Subfield generated by traces of some elements in finite fields

Question

I'm doing exercises on Bonnafe's beautiful book Representations of $SL_2(\mathbb{F}_q)$. The first exercise is:

1.1. Let $k$ be the subfield of $\mathbb{F}_{q}$ generated by $\{ \operatorname{Tr}_{2}(\xi):\xi\in \mathbb{F}_{q^2} ~,\xi^{q+1}=1\}$. Show that $k=\mathbb{F}_{q}$. (Hint: Set $q^{\prime}=|k|$ and show that, if $\xi \in \mu_{q+1}:=\{a\in\mathbb{F}_{q^2} ~:a^{q+1}=1\}$, then $1+\xi^{2}+\xi^{ q^{\prime}}+\xi ^{q^{\prime}+1}=0$.)

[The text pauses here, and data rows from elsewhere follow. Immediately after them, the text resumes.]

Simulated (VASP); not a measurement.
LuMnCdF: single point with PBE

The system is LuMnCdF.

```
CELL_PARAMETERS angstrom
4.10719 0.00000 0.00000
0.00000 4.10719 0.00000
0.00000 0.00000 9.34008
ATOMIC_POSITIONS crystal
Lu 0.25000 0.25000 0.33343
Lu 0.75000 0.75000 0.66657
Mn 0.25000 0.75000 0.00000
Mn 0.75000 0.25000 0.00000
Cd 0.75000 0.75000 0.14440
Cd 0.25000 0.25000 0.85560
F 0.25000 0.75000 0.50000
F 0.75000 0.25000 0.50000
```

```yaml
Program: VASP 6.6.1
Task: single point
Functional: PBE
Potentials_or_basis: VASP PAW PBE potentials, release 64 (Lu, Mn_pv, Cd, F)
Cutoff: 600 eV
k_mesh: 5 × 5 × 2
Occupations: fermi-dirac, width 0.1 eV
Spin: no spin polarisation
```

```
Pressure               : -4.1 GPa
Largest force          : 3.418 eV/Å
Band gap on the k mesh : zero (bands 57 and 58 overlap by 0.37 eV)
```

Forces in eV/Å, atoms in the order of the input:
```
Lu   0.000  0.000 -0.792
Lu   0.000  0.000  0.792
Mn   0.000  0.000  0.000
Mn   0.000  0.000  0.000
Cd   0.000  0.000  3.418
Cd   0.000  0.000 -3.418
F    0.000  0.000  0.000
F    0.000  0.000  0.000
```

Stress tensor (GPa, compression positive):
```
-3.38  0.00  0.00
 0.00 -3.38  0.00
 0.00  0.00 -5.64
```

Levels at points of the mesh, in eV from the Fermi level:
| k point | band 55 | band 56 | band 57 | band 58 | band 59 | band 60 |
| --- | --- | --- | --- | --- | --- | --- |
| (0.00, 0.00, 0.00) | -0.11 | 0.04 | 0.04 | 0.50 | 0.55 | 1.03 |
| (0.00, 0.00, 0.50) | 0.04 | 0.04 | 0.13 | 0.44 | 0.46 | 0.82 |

I met some difficulty, as follows.

If $\xi\in\mathbb{F}_{q^2}$, then $\operatorname{Tr}(\xi):=\xi+\xi^q$. Then by the hint we have $$(\xi+\xi^q)^{q'}=\xi+\xi^q.$$ Expanding this, and remember that $\xi^q=\xi^{-1}$, we obtain $\xi+\xi^{-1}=\xi^{q'}+\xi^{-q'}$, and this is $1+\xi^{2}=\xi^{q'+1}+\xi^{-q'+1}$. Still I couldn't see how this is equivalent to the hint.

By the way, even assuming the claim of the hint. I still had no idea how to deduce the result of the exercise. Can anybody give me some help? Any suggestion or hint will be welcome. Thanks a lot in advance!

Answer 1

I don't understand the hint.

• The point is that $$\Bbb{F}_{q^2}=\Bbb{F}_p(\zeta_{q+1})$$

  (proof: write $q=p^n$, then $\Bbb{F}_p(\zeta_{q+1})=\Bbb{F}_{p^m}$ where $m$ is the least integer such that $p^n+1|p^m-1$. As $\gcd(p^{2n}-1,p^m-1)=p^{\gcd(2n,m)}-1$ we get that $\gcd(p^n+1,p^m-1)$ divides $p^{\gcd(2n,m)}-1$. So $p^n+1|p^m-1$ gives that $\gcd(2n,m)> n$ ie. $m\ge 2n$)

• Whence $$Tr_{\Bbb{F}_{q^2}/\Bbb{F}_q}(\Bbb{F}_p(\zeta_{q+1}))=\Bbb{F}_q$$

Conclude by noting that $\Bbb{F}_p(\zeta_{q+1})$ is the subgroup of $\Bbb{F}_{q^2}$ generated by the roots of $x^{q+1}-1$ so that the LHS is the subring of $\Bbb{F}_{q^2}$ generated by the traces of roots of $x^{q+1}-1$.

Answer 2

I might do this as follows, related to the hint in a way. Turning it into a counting argument.

Consider the set $$S=\{z\in\Bbb{F}_{q^2}\mid z^{q+1}=1\}.$$ As $\Bbb{F}_{q^2}^*$ is cyclic of order $q^2-1=(q-1)(q+1)$ it follows that $S$ is a cyclic subgroup of order $q+1$. As $\gcd(q+1,q-1)$ is $1$ or $2$ according to whether $q$ is even or odd, we see that $S\cap \Bbb{F}_q=\{\pm1\}$.

If $z\in S\setminus\{\pm1\}$ then the minimal polynomial of $z$ over $\Bbb{F}_q$ is $$m_z(x)=(x-z)(x-z^q)=x^2-Tr(z) x+z^{q+1}=x^2-Tr(z)x+1.$$ This is shared by exactly two elements of $S$, namely $z$ and $z^q=z^{-1}$. It follows that the trace function takes at least $(q-1)/2$ distinct values in $\Bbb{F}_q$. That's quite a few for them to fit into a proper subfield, don't you think?

The largest proper subfield of $\Bbb{F}_q$ has $\sqrt q$ elements, but $(q-1)/2>\sqrt q$ whenever $q\ge 6$. Meaning that the claim is in doubt only when $q\in\{2,3,4,5\}$. The prime fields are obviously out of the reckoning, so that leaves $q=4$. But with $q=4$ zero is not a trace of an element of $S\setminus\{1\}$. For if $z+z^{-1}=0$ then $0=z^2+1=(z-1)^2$. Hence the trace takes two non-zero values on $S$ ruling out proper subfields.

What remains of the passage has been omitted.